Wednesday, May 21, 2008

Mayhem!

If there is one thing I look forward to each year, it's Mayhem. That's when I spend a week in Boise with fellow ceramic artists Sarah Minkiewicz, Joan Berkwitz and Lynn Fraley. It's a week set aside for sharing ideas, learning new techniques and just generally being inspired. (Well, that and consume an insane amount of food.)

It has become our tradition to undertake a big project for the week. This year we had something particularly ambitious in mind. It began with an innocent enough question at last year's gathering. Sarah wanted to know if Joan could mold her traditional sculpture Stormwatch in ceramic. His complex, swirling mane and tail would have been daunting enough, but he was also a scale not usually done in earthenware. (Plaster molds absorb the water from the casting slip, and large horses require molds that are too heavy to tip and drain once they are wet.) But the idea of seeing him in ceramic was too tempting, and Joan agreed to try.

And even now, after spending a week working on one, it's hard to believe she did it. The nineteen-piece mold is an amazing bit of engineering. I have often wondered if anyone else is making complex plaster molds like these - for any application.

Anyway, at this point I'll just share some photos I took during the week.



Here is Sarah de-molding a Stormwatch. Once he comes out of the mold, he takes over six hours to clean and assemble. I should also point out that this a really rare in-focus photo of Sarah. These are typical photos of Sarah.



She is never still! I used to think I was a high-energy, bouncy sort of person. But I am just not in the same league. My camera could not cope.



No, we didn't render Joan down to make slip! Most of us who make earthenware horses use Joan's slip recipe, which is itself close to the original Hagen-Renaker slip recipe. I suspect that after staying up until all hours for days, Joan might say it was the only thing still fresh!

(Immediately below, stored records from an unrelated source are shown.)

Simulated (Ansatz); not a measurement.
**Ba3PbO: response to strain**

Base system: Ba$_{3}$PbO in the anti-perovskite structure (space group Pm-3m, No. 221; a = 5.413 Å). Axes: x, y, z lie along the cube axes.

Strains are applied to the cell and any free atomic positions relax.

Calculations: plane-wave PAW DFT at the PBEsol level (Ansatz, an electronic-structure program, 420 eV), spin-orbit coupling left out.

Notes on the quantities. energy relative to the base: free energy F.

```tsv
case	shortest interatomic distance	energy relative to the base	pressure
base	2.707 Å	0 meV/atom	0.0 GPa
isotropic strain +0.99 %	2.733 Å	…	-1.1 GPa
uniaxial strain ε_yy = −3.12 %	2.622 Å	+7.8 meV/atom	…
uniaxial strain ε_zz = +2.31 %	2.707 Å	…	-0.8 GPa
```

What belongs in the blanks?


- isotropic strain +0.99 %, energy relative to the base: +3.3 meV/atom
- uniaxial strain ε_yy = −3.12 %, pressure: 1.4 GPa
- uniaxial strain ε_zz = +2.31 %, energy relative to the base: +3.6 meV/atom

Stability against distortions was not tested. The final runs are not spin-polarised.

And here is Joan, doing what we both did all week - scritching little roan hairs in with an xacto blade. All I can say is there are a lot of square inches on a traditional scale horse!



And here is Lynn, bringing us a box. We got so excited when she arrived, because we thought she had said she brought us brownies. (We had just spent the previous night at her home, enjoying her cooking, so we had good reason to be happy about this.)



What she had said was that she brought Brownie, not brownies. We were all terribly disappointed - all out of proportion to how hungry we could have possibly been at that point. Mayhem has a way of making food seem really important. (Maybe to balance out how unimportant sleep becomes!)



Here is Sarah's enormous kiln ("Big Al") loaded up for a bisque fire. You can see the two Stormys and Sarah's two plaques, as well as an assortment of greenware. I believe this was the last bisque firing for these pieces before the glazing fire.

You can see the finished Storms here. And you can see Sarah's plaques here. I have more things to post - it was a busy week - but I fear this is already a long post to slog through so I'll save them for another time.

7 comments:

mel said...

It is sad that I have not laid eyes on Sarah in years, yet that trio of images is exactly how I remember her: a blur of energy, laughter, and wonderment.

Jen said...

Could you make a person any more eager to try to learn the clinky trades!? I am totally dying here! :D

Heather said...

Thanks sooooo much for sharing Leslie.....the pictures and comments were wonderful. What talent you all have. ~Heather

Heather A@desertnightcreations.com said...

Oh Mah Gawd! I would have loved to have been in that room with you wonderful, creative people! I'm Greeeeeen With envy!

Heather Abounader
www.desertnightcreations.com

Joanie said...

It was certainly crazy. My digestion is still working overtime to compensate.
You can see how BIG Sarah's kiln is... those two are trad. scale horses! We called it the Gaping Maw.
"FEEEEEDDDDDD MMMMEEEEEE"

We had to grip our Stormys by his leg that has tail swirling around it...and scritch until all hours. My arms ached for days. It was a pretty compressed time scale to get all of that scritching done it, but we did it by golly! Thanks to Chris the Bartender.

Lesli Kathman said...

Yes! Chris makes wonderful Grasshoppers and Mojitos, which oddly enough help a person continue to roan things at 2am.

Becky Turner said...

I am so jealous! Id have loved to be with a group of people as creative, artistic and knowledgeable as you guys! that looked like you all had so much fun too!. I hope someday to be able to have a small group get togather once a year too..it would be so fun..I also want to learn more about doing my work in clicky...
Im looking onto getting a kiln.. nothing as large as Saras.. maybe someday! hoe fun that would be I just have no room here right now. LOVED the shiny Stormys!!! wow!!!